Toby A Inkster wrote:
One of the principles <http://microformats.org/wiki/principles> of
microformats is to build around current behaviours and usage patterns.
Microformats involve adding a few class names and rel values to
existing semantic HTML; they should not require major overhauls in
publishing patterns. Requiring authors to fiddle with .htaccess files
(or whatever) to provide themselves with a clean tagspace raises the
barrier to entry too high. The alternative: asking them to use a third
party's tagspace (e.g. link all their tags to Wikipedia or Technorati
or whatever) is unrealistic, and doesn't fit with existing publishing.

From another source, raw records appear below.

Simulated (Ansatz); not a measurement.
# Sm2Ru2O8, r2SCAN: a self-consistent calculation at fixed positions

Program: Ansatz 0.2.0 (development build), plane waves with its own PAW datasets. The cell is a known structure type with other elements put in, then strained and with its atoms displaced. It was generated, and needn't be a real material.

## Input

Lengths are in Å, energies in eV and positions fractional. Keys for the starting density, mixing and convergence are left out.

<a rel="tag" href="http://example.com/tags/TheTag">NotThis</a>
<a class="tag" href="http://example.com/tags/NotThis">TheTag</a>
+1
Looks good to me. In principle... I'm sure there are some practical
wrinkles with a three-letter class that is also the name of a major part
of HTML!
I favour this approach: apart from the practical consquences that you
pointed out of having semantics in URLs and of not looking at real world
examples, I have also previously expressed* my unease that the current
rel-tag spec means that this Microformat is taking a position on URL
opacity.
Those of us who favour opaque URLs (actually for practical reasons such
as clean separation of concerns, maintainability, etc.) are unhappy with
being forced into a semantic URL schema when using rel-tag.